At a refinery on India’s western coast, the hum of machinery hasn’t changed but the fuel running through its future might. Engineers in hard hats huddle over control panels, not to optimize crude oil, but to test something far less visible: hydrogen stripped from water using solar power. It is quiet work, almost invisible. Yet the stakes are enormous. If it succeeds, the same pipelines that once carried fossil fuels could soon carry a cleaner promise, one that could reshape India’s industrial backbone.
India is betting big on green hydrogen aiming to produce 5 million tonnes annually by 2030, a figure that would dwarf today’s global output and position the country as a clean energy powerhouse. This isn’t just about climate ambition. It’s a strategic play: to cut energy imports, dominate emerging global markets, and redefine industrial growth. But as India accelerates, it faces a familiar tension between bold targets and the hard realities of cost, infrastructure, and global demand.
Start with scale. India’s target of 5 million tonnes isn’t incremental, it’s transformative. It implies building massive renewable capacity, expanding electrolyser manufacturing, and creating entirely new supply chains. The government is backing this push with subsidies worth roughly $2.1 billion, signaling long-term commitment.
Then there’s the cost curve, the make-or-break factor. Green hydrogen production costs have already fallen to around $3 per kilogram, with a goal of reaching $2 by 2032. That decline matters because green hydrogen still struggles to compete with cheaper, fossil-fuel-based alternatives. Globally, it remains one of the most expensive clean fuels, even as technology improves.
India’s strategy hinges on solving that equation faster than anyone else.
The industrial case is compelling. Green hydrogen could decarbonize sectors that electricity alone cannot steel, fertilizers, refining. These are the backbone industries of a developing economy, and also its biggest emitters. Replacing fossil fuels here isn’t optional; it’s essential for meeting climate targets without slowing growth.
But ambition collides with friction.
Infrastructure is the first bottleneck. Producing hydrogen is one challenge; transporting and storing it safely is another. Pipelines, storage facilities, and export terminals require billions in investment and years of planning.
Demand is the second. India is counting on exports potentially sending a large share of its output overseas. Yet global markets remain uncertain. Policy delays in Europe and shifting clean energy priorities have already raised doubts about near-term demand, potentially pushing timelines beyond 2030.
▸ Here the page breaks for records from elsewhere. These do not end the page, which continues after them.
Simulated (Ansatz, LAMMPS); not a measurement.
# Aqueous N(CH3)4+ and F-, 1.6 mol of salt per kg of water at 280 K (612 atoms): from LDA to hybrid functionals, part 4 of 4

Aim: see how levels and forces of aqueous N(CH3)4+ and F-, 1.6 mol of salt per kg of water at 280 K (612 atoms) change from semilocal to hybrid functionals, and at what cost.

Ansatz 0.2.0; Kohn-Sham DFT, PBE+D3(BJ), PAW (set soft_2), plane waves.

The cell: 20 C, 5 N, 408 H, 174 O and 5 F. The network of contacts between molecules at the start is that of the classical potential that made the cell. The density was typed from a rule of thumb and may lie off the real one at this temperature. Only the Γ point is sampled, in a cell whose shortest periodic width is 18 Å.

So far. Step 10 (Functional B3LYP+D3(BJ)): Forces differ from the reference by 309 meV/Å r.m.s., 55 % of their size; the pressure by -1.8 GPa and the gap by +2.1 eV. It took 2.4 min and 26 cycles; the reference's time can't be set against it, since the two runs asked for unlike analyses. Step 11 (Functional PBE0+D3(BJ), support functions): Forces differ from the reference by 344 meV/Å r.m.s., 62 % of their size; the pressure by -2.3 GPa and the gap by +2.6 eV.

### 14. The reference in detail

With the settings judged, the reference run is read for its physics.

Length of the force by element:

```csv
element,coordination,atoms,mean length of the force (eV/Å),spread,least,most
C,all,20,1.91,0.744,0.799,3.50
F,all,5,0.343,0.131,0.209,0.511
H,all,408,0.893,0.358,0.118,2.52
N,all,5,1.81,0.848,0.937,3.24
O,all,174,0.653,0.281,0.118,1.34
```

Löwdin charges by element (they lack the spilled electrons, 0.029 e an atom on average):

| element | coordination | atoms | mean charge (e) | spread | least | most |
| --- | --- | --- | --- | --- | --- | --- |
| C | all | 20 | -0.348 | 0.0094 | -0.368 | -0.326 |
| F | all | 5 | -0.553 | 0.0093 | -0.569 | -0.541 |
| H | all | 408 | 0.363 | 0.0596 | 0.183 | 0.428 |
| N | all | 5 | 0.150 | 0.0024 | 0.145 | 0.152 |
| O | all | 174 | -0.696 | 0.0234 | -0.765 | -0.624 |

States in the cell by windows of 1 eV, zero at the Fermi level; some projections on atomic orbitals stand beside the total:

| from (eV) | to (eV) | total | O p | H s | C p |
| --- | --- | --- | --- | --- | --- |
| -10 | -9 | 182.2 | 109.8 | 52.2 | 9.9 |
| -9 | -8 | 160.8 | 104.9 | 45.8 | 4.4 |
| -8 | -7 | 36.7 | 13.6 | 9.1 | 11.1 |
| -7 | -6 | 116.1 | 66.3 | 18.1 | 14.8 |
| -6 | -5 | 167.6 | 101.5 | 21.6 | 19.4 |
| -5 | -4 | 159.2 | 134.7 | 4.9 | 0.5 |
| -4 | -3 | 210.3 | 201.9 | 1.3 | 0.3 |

And then there’s competition.
China is investing heavily, pouring billions into hydrogen projects and scaling manufacturing aggressively. The global race is no longer about who adopts clean energy, it’s about who controls its supply chains.
India’s advantage lies in its renewable resources and lower-cost labor. Its risk lies in execution.
India’s green hydrogen push is less about fuel and more about power, economic, industrial, and geopolitical. If costs fall and infrastructure catches up, the country could lead the next energy revolution. If not, it risks building ambition faster than it can build reality.